The Independent reports our constructive dismissal claim

    Our client sued his employer in the Central London Employment Tribunal for constructive dismissal and victimisation for whistleblowing. He alleged that he suffered detriments after he blew the whistle on corruption, and was forced out of his job.

    Read the full story below.

     

    The Story

    One of Britain’s leading housing repair companies, which is funded by taxpayers’ money, is at the centre of extraordinary fraud, bribery and corruption allegations involving contracts with a string of public authorities.

    Senior directors at the Respondent, which maintains around 10 per cent of the country’s social housing stock, received cash “backhanders” in return for contracts, according to allegations made at an employment tribunal.

    The Claimant, a former regional manager, claims executives were secretly overpaid by corrupt individuals working for their clients, which include a number of councils and housing associations across southern England.

    The whistleblower claims he was victimised after raising concerns over the alleged corruption with his superiors at the Respondent. He is suing the company for constructive dismissal.

    The Claimant claims the alleged malpractice surfaced at [company], which was bought by the Respondent in 2012. However, he claims both companies covered-up the alleged fraud and says he has since been placed on a construction “blacklist” for blowing the whistle.

    At a hearing at Central London Employment Tribunal last week, the Claimant also said his house was burgled earlier this month – on the day his witness statement was sent to the company, whose order book stands at £3.8bn.

    The former manager told the tribunal that police who attended the crime scene believed it was a “professional job”; the burglars had only removed his computers and external hard drives, while leaving jewellery, televisions and other expensive items.

    There is absolutely no suggestion that the Respondent was behind the burglary.

    The Claimant said he was first alerted to the alleged malpractice when he discovered the Respondent “overclaiming and overcharging” on its contract with a Borough Council in south London.

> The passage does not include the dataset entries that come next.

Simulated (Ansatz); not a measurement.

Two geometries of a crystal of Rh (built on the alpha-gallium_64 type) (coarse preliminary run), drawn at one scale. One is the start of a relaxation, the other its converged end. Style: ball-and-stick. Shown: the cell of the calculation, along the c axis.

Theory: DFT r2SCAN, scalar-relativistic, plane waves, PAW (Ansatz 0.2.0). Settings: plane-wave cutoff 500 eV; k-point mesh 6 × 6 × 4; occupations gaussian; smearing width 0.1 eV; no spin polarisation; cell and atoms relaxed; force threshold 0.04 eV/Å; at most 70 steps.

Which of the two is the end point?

    “The Respondent regularly made commercial claim for payment for work they had either not carried out …  or not completed the work … or not actually done any work at all,” he said in a witness statement lodged at the tribunal.

    “The overclaiming came in many guises …. These same actions of overclaiming were occurring on many other contracts and clients. I would estimate that the overclaiming covered at least 100,000 to 160,000 properties.”

    Mr Strong’s most serious allegations at the tribunal centre on bribes said to have been paid by clients to Respondent directors who deny the allegations.

    In his witness statement, the former Respondent commercial manager claims he was told that one client – which manages 15,000 homes for 26 councils – had “requested the removal of [name]” from its contracts as the organisation “had a problem with … his integrity”.

    The Claimant said in his witness statement: “Cyclical work, which predominately involved the redecorating on a cyclical basis of housing association properties was being allocated by [client] to the Respondent at illegally enhanced rates.

    “The agreed percentage for overheads and profit on the cyclical contract was 18 per cent, but [client] was paying the Respondent 30 per cent. In addition, there were allegations of money exchanging hands for the allocation of works … enhanced payments being made to the subcontractor were being paid out to the employees involved at [client] and the Respondent.

    “These payments, I understand, were being made in cash. Over the period I was able to investigate, I would estimate that this was in the region of £200,000 on the cyclical works of [client]  during 2011 and 2012. I do not believe these actions were isolated to either just [client] or this one element of [client] works.”

    The Claimant told the tribunal that he confronted [name] after a man called [name] had come to him to warn that people were “paying money to individuals as a backhander”.

    “ [name] was implicated in all of this because he is said to be one of those receiving money,. He said that he told [name]: “This is current. This is happening right now …” He [name] told me to get rid of [name] and get on with it.”

    The Claimant said he also confronted [name] later that day. “Both denied any involvement in alleged fraud, bribery or corruption,” said the Claimant in his witness statement. However, he told the tribunal: “If I could read body language, I would say both men were panicked.”

    In his witness statement, the Claimant said he was motivated by a “wish to do things that are right by our clients and their tenants”, but once he raised his concerns he said “all authority and responsibility that had previously been mine had been removed from me”, he said.

    “I was made to feel that everything I undertook was not considered good enough … never supported in any way, just nasty comments and further reduction of my role or demeaning tasks and comments.”

    The Claimant added that he was “criticised and ridiculed for being on the clients’ side” and was placed “physically out of the way” in Kent, which he described as the “place they felt I could do least damage to the company in respect of the corruption and fraud that was going on”.

    Eventually, the Claimant quit the Respondent, which had also allegedly failed to take action over the corruption claims.

    The Claimant, told the tribunal that an employee at a recruitment agency has since told him: “You have no chance of getting any further work because you are on a blacklist.” the Claimant said he asked them to put that in writing, but claimed the person at the other end of the line laughed, saying: “Do you think I am stupid?”